Degradation of performance on nodes with higher number of cores?

jcaballe · April 24, 2023, 10:01am

Hi,

we have recently added new nodes to our batch farm, each one having 256 cores.
Users are reporting timeouts reading from CVMFS, mostly on those nodes.
Is it possible the performance of the client suffers as the number of cores increases?
This is the current setup, would it be better to increase those numbers:

CVMFS_MEMCACHE_SIZE=64
CVMFS_QUOTA_LIMIT=80000

Thanks a lot in advance.
Cheers,
Jose

jcaballe · April 25, 2023, 11:50am

Hi again,

more generally, the feedback from the users talks about a lot of timeouts reading content from CVMFS.
What would be the best way to troubleshoot these timeouts?

Cheers,
Jose

jakob · April 25, 2023, 12:42pm

Hi Jose,

At this number of cores, it is quite possible that you run into scalability issues. Certainly use the latest cvmfs version (2.10.1, and 2.11 when it will be released later that year).

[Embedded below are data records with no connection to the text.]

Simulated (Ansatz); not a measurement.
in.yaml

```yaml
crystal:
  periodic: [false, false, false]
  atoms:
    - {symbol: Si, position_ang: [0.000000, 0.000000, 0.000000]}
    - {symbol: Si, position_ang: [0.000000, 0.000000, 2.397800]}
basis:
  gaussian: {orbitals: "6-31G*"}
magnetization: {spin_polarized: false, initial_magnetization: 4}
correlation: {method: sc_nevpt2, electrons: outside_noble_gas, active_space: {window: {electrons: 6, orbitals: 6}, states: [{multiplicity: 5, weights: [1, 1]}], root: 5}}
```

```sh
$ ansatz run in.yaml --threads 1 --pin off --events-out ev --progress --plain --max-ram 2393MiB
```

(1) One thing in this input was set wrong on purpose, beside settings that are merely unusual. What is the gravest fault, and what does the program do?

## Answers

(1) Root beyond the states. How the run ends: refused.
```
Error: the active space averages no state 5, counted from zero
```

Are the timeouts on the level of the user jobs or are these cvmfs timeouts resulting in EIO errors? If it is the latter, it may be rather a Squid problem.

Cheers,
Jakob

jcaballe · April 25, 2023, 2:23pm

We are still using 2.9.x. This may be the perfect excuse to upgrade.
I will ask about the exact error.

jcaballe · April 26, 2023, 12:08pm

Hi,

It is really hard to tell if it was really a problem with CVMFS or not.
The error from ATLAS jobs is

export ATLAS_LOCAL_ROOT_BASE=/cvmfs/atlas.cern.ch/repo/ATLASLocalRootBase;
source ${ATLAS_LOCAL_ROOT_BASE}/user/atlasLocalSetup.sh -c CentOS7']' timed out after 660 seconds

but no further indication on what exactly timed out.
Should there be anything in the logs on the client host (/var/log/messages in our case) when an attempt to read from CVMFS times out? I don’t see anything.

Cheers,
Jose